Downed Plane Victim's Father Marches To Ottawa To Demand Justice

Mehrzad Zarei (left), father of one of the victims aboard Ukrainian Flight 752, in front of the closed embassy of the Islamic Republic in Ottawa on August 25, 2022
Mehrzad Zarei (left), father of one of the victims aboard Ukrainian Flight 752, in front of the closed embassy of the Islamic Republic in Ottawa on August 25, 2022

The father of one of the victims aboard Ukrainian Flight 752, which was shot down by Iran’s missiles in 2020, has arrived in Ottawa after marching for over two weeks to meet Canada’s premier.

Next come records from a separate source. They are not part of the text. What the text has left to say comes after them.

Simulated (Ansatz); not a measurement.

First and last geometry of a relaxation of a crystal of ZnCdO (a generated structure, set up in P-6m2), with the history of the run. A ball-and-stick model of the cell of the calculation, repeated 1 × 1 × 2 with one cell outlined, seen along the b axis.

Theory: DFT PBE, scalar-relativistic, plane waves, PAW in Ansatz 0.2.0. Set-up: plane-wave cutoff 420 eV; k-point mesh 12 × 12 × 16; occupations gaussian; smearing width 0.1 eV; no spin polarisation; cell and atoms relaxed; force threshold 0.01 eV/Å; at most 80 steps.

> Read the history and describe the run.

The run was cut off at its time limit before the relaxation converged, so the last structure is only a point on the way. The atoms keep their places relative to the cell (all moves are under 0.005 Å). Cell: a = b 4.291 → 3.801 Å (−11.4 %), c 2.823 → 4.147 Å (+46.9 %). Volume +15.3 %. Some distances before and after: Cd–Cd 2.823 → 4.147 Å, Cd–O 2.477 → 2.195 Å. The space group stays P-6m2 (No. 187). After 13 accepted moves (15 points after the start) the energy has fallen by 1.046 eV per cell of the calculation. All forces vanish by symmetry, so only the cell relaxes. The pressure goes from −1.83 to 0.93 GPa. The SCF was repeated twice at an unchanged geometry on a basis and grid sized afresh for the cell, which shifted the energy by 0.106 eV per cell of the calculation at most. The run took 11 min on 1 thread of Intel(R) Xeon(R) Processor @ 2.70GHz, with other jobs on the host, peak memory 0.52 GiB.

Mehrzad Zarei, father of 17-year-old Arad who died in the shootdown, who had started his symbolic 400-kilometer march from his son's grave in Richmond Hill, Ontario, arrived in Ottawa Thursday hoping to personally deliver his protest letter to Prime Minister Justin Trudeau.

With Trudeau out of town, Zarei held a meeting with parliamentary secretary to the prime minister Greg Fergus instead. Family members of other victims from Flight 752 who held photos of their loved ones and remained outside the Prime Minister's Office.

"Today's message, we say, enough is enough," Zarei told reporters before the meeting, and went on to read his letter addressed to Trudeau.

Criticizing a lack of justice for the victims of the incident, he demands that Canada designate Iran’s Revolutionary Guard as a terrorist organization, as was stipulated by a Canadian parliament's resolution in 2018. Other demands include Canadian sanctions on Iranian authorities and for the case to be pursued at the International Court of Justice, and The International Civil Aviation Organization (ICAO).

Having planned a sit-in in front of the parliament, the family members will return to Ottawa on October 4 to mark 1,000 days since the flight was shot down and to renew their calls for justice.

The airliner was shot down by two air-defense missiles fired by the IRGC on January 8, 2020, as it took off from Tehran’s Imam Khomeini International Airport. Only hours earlier, the IRGC had fired more than a dozen missiles at Iraqi bases hosting US and coalition troops in retaliation for the killing of the IRGC Qods Force Commander Ghasem Soleimani who was killed in Baghdad by a US drone strike just five days earlier.